Perhaps the most salient qualities of Olinda, in contrast to the fiction of its day, are restraint and control. With the exception of the rather ridiculous way in which the complications are resolved at the end (Orontes's sequestration and death from smallpox), everything in the novel is planned and motivated with some care. Inclinations develop slowly and believably; the spring of action, barring a few not very fantastic coincidences and accidents, are anti-romantic—almost too much so. Indeed, such criteria of the “modern novel” as those proposed by Ian Watt9 are all modestly but adequately met. Most important, the situation and behavior of the heroine, her values, and the world in which she lives are (but for their sketchy development) what a reader of Jane Austen might take for granted, yet are all but unique before 1740.

Here is a middle-class heroine who is fully as moral as Pamela, but with a wry sense of humor; she defers to her mother as a matter of course when marriage is in question, yet would willingly evade parental decrees; she is capable of Moll Flanders's examinations of motive, yet sees through her own hypocrisies; she lives in London in reduced circumstances and agrees to a marriage of convenience although tempted to engage in a dashing adultery; and she endures the onset of both love and jealousy without melodramatic or sentimental posturings.

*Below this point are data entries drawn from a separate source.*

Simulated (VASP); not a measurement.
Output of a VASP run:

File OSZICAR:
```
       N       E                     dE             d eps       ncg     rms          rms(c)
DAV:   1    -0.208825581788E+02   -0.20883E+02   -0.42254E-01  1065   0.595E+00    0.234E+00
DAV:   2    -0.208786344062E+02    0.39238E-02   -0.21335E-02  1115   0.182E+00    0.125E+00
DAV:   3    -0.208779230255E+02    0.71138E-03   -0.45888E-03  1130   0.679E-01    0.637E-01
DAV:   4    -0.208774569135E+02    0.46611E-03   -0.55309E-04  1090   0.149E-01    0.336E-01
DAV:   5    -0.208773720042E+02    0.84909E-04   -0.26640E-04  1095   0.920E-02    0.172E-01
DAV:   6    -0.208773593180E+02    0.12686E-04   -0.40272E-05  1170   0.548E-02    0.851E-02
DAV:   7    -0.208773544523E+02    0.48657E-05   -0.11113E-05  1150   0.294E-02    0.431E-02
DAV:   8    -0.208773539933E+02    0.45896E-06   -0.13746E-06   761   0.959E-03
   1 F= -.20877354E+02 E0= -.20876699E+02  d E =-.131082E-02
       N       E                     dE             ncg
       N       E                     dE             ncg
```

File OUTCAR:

Other technical achievements of Olinda aside, the portrait of the heroine as she reveals herself to her confidant is the novel's most significant feature. A fictional heroine of this early date who can be sententious without being tedious, who is moderately and believably witty, who is courted by a gold-smith (even though, conformably to the times, he is named Berontus) rather than a prince borrowed from Astree, and who satirizes herself soberly for scorning him, who meets her ideal lover with a business letter rather than in a shipwreck, and who level-headedly fends him off because he is both married and a would-be philanderer, is a rarity indeed.

Olinda commends itself to the student of English literary history principally for two reasons: because it so ably anticipates in embryo so many features which the English domestic and realistic novel would develop in its age of maturity and popularity, and because we do not yet understand, and need to investigate, the cultural factors-literary, social, and economic—which prevented the kind of achievement it represents from being duplicated with any frequency for several decades.

Notes

  1. Walter Allen, The English Novel (New York, 1968), p. 4.

  2. Advertised in the Term Catalogues, Trinity Term, 1693 (II, 466); Wing L1784, L1785.

  3. It is listed in Harold C. Binkley, “Letter Writing in English Literature” (unpublished Harvard dissertation, 1923).

  4. They included Familiar Letters [of] Rochester (2 vols., 1697), Familiar and Courtly Letters [of] Voiture (2 vols., 1700), A Pacquet from Will's (2nd ed., 1705), The Works of Mr. Thomas Brown (2-4 vols., 1707—), and The Lady's Pacquet of Letters (1710). Briscoe was not in every case the printer of the first edition.

  5. “A Cologne. Chez ***. MDCXCV.” A copy of the volume is in the Bibliotheque de l'Arsenal in Paris.

  6. See DNB, s. v. “Cockburn, Catherine”; Edmund Gosse, “Catharine Trotter, the First of the Bluestockings,” Fortnightly Review, N. S., No. 594 (June 1916), pp. 1034-1048; Alison Fleming, “Catherine Trotter—‘the Scots Sappho,’” Scots Magazine, XXXIII (1940), 305-314. The source from which all three are derived is Thomas Birch's The Works of Mrs. Catherine Cockburn (2 vols., 1751), including letters and a prefatory biography.

  7. The play is reproduced in the Augustan Reprint Society's Publication No. 124 (Los Angeles, 1967), with an introduction by Lucyle Hook.

  8. Page references are to the “second edition” of 1715. See Paul B. Anderson, “Mistress Delariviere Manley's Biography,” MP, XXXIII (1935-36), 270-271, for further details.

  9. The Rise of the Novel (London, 1957), Chapter I.